Executive Summary
Artificial intelligence (AI) is transforming industries, driving automation, improving decision-making, and enabling new efficiencies. However, its rapid adoption introduces unique security risks that traditional cybersecurity measures are not equipped to handle. AI models are vulnerable to data poisoning, adversarial inputs, model theft, and prompt-injection attacks, making them prime targets for exploitation. Adding to these challenges is the rise of agentic AI—autonomous AI agents capable of making decisions and executing tasks with minimal human intervention. These systems introduce new risks, such as unchecked autonomy, adversarial manipulation, and unintended consequences, further amplifying the need for a proactive AI security strategy.
This report provides security and technology leaders—including CIOs, CISOs, CDOs, and other key stakeholders—with a comprehensive analysis of AI and agentic AI security risks, regulatory challenges, and best practices for mitigation. It explores how AI-specific vulnerabilities differ from traditional cybersecurity risks and why securing AI systems requires new approaches. With agentic AI increasingly embedded in automated workflows, decision-making systems, and cybersecurity operations, organizations must rethink their security frameworks to ensure that these AI-driven agents remain controllable, auditable, and aligned with organizational objectives. The report also examines the evolving regulatory landscape, including guidance from NIST AI RMF, the EU AI Act, and ISO/IEC 42001, while outlining a strategy for aligning AI security efforts with compliance requirements.

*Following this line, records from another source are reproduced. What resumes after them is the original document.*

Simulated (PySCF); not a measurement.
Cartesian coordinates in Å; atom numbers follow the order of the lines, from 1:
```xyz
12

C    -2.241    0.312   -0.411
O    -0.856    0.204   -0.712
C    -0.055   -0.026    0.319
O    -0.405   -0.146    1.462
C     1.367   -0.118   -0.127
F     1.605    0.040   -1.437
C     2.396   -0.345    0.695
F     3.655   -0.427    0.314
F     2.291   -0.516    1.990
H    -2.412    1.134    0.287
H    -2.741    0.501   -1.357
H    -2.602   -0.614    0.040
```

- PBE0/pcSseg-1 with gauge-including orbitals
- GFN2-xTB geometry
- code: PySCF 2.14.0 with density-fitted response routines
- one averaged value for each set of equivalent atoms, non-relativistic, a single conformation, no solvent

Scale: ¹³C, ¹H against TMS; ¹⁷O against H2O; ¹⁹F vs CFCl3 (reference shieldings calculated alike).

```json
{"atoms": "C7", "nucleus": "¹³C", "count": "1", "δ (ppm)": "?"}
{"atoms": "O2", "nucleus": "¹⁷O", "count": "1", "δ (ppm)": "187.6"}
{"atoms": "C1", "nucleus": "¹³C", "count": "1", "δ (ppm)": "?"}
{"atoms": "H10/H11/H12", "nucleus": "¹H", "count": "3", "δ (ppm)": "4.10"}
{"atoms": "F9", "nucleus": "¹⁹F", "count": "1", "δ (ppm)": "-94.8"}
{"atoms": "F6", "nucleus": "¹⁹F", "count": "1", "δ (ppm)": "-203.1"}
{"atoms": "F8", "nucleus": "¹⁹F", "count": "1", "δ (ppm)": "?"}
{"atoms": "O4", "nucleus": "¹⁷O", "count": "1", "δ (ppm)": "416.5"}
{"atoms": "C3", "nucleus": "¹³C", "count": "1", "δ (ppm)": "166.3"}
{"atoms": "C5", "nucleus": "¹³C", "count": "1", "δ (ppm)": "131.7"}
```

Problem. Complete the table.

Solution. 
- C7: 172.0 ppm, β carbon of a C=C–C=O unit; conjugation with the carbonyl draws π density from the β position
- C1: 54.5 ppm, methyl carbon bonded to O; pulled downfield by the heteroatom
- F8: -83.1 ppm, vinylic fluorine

AI security is not just a technical challenge but also a strategic imperative requiring executive buy-in and cross-functional collaboration. Data governance is foundational, because securing AI begins with ensuring the integrity and provenance of training data and model inputs. Security teams must develop new expertise to handle AI-driven risks, and business leaders must recognize the implications of autonomous AI systems and the governance frameworks needed to manage them responsibly. Industries such as healthcare and finance, where AI decisions have real-world consequences, face even greater scrutiny, necessitating proactive security measures before regulations mandate compliance.
As AI adoption accelerates and agentic AI systems gain more autonomy, organizations must shift from reactive security approaches to proactive risk management. This report serves as a strategic guide for CxOs and security leaders, equipping them with the knowledge to assess AI risks; implement security best practices; and build resilient AI systems that maintain trust, compliance, and operational security in the world of increasingly autonomous AI.